Baseball coming clean, performance enhancing drugs and Mitchell Report.
For years the standard play had always been, deny, deny till it feels real, and pretend until it goes away. Nobody believed but we accepted it, because we love the sport. Baseball, as American as apple pie and just under its golden, roasted, exterior there was some juice.
Baseball is America; it’s the crunch of earth, the feel of the grass at your feet and the clearest of blue skies on a diamond sunny day. It’s hope, the crack of the bat as it connects, the smell of the leather, the feel of the wood. As the generations passed each hero building on the last, the stakes raising ever higher, something had to give, integrity had to go, Baseball is America, call me an iconoclast, but our heroes had to die.
It started with 2003’s Mitchell Report and names like Cabrera, Cust, and Bones. What followed was Kirk Radomski’s “guilty conscience” he would not go down alone and so he brought with him dozens upon dozens. He even provided evidence. The not so well kept secret was out.
In 2000 Tony Gwynn estimated 30% of MLB players were using performance enhancing drugs. That was a conservative estimate. The blame game went under way, the coaches, the doctors, it was every one’s fault except the players. So why now, why are they coming out on prime time news and admitting their crimes. Worst yet, why are they crying about it? Well, they say steroids makes your balls shrink, and I’d say that answers the question.
Remember the glorious 1998 season? It was Sosa versus McGwire, it was the Irish working class versus the children of immigrants, it was the glorious rebirth of the great white hope, a nice, clean, emblematic competition echoing the racial tensions of the country it represented. It’s timing could not have been better. Some say it saved baseball, bringing it back to the forefront of pop-culture. The Titans had returned from their slumber and they were poised to retake the world. It turns out, like a whole lot of America, it was just a smoke screen, and mirrors showing us what we wanted to see.
Sure, looking back today, it leaves a bitter taste in my mouth, but I was a kid then, and I loved it. It’s a little like Santa-Clause, everything we’d been told was a lie, but all the joy we’d felt at the time can’t be taken away and in retrospect that’s why they did right? They did it for us.

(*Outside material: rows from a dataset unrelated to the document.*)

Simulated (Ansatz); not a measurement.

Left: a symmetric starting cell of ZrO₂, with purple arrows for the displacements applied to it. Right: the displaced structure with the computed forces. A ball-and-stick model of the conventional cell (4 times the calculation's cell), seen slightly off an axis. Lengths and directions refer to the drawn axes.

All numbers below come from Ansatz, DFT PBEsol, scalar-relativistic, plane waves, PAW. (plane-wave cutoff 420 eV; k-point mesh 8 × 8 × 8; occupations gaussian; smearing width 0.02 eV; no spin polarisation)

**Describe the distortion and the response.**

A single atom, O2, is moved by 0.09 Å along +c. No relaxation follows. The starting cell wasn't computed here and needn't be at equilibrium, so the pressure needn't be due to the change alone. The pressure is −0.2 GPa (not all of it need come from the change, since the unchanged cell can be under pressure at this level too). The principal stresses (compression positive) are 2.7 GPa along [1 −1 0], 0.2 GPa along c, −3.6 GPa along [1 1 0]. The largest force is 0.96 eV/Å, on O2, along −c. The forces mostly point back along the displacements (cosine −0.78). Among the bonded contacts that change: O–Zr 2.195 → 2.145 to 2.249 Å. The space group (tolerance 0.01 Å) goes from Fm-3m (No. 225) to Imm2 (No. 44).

After sanctions, legislations and witch hunts, lists were made and recently made public. And now comes the time where all the rats must either scurry towards the light, or die, drowned in a river of their own f***s. And so most are choosing the light, and how can you blame them? Just like Giambi who admitted his sins in 2005 and threw himself at the mercy of the people, hoping the truth would set him free from our pitchforks. And in return for their honesty we spare them the gauntlet, we forgive and we forget, because just like a girlfriend who years after a glorious relationship, teary eyed, admits to having cheated on you, it no longer matters and when it did, it was beautiful.
Let’s go down the list, Barry Bonds, Alex Rodriguez, Cabrera, Clemens, Sheffield, Rios, Santiago, Giambi, Joyner, Palmeiro, Gonzalez, Hollins, Alvarez, Martinez, Boone, there’s too many to innumerate and if we new the truth, we’d have to sanction the entire league. If we seriously removed all the performance enhancing drug users, we’d be left having to recruit from high-schools, and even then, we’d have to worry.
They all brought different arguments, “the drugs were not illegal at the time”, “I did it for my health”, “It happened without my knowledge”. The entire story reeks of “I did not inhale”. It’s the classic case of men brought to their knees by their past indiscretions, of the untouchables brought down a peg for our viewing pleasure.
With Canseco’s “Juiced” autobiography in 2006 it was all over. The man even endorsed the use of these “supplements” he thinks they’re a good thing. It’s Machiavellian really, if you can’t win the conversation, just change the premise and put the very foundations of the argument into question. Shine a new light, we’ll see a different face, right?
At the end of the day the question here isn’t who did it, because they all did it. And the question isn’t why, because they did it for recognition, or due to pressure, they did it to further their careers, for material gain, endorsements, to be on billboards, to become heroes in the eyes of children, to be saluted at all the parties and have more money stashed than Fort Knox. If you ask me it’s about public opinion and an athlete’s willingness and ability to dance for the masses.
The train wreck that is MLB had come to a stand still, and we the people wanted a show, we wanted to be wowed. Barring any stellar performances we would take the next best thing, a massacre. We were hungry for something, and for years, they fed us, they fed us at the expense of honor, integrity, of truth, they fed us and we ate it up.
After all, this is baseball, as American as apple pie, a dessert, a guilty pleasure, all taste, little substance, representing a time that’s dead and gone.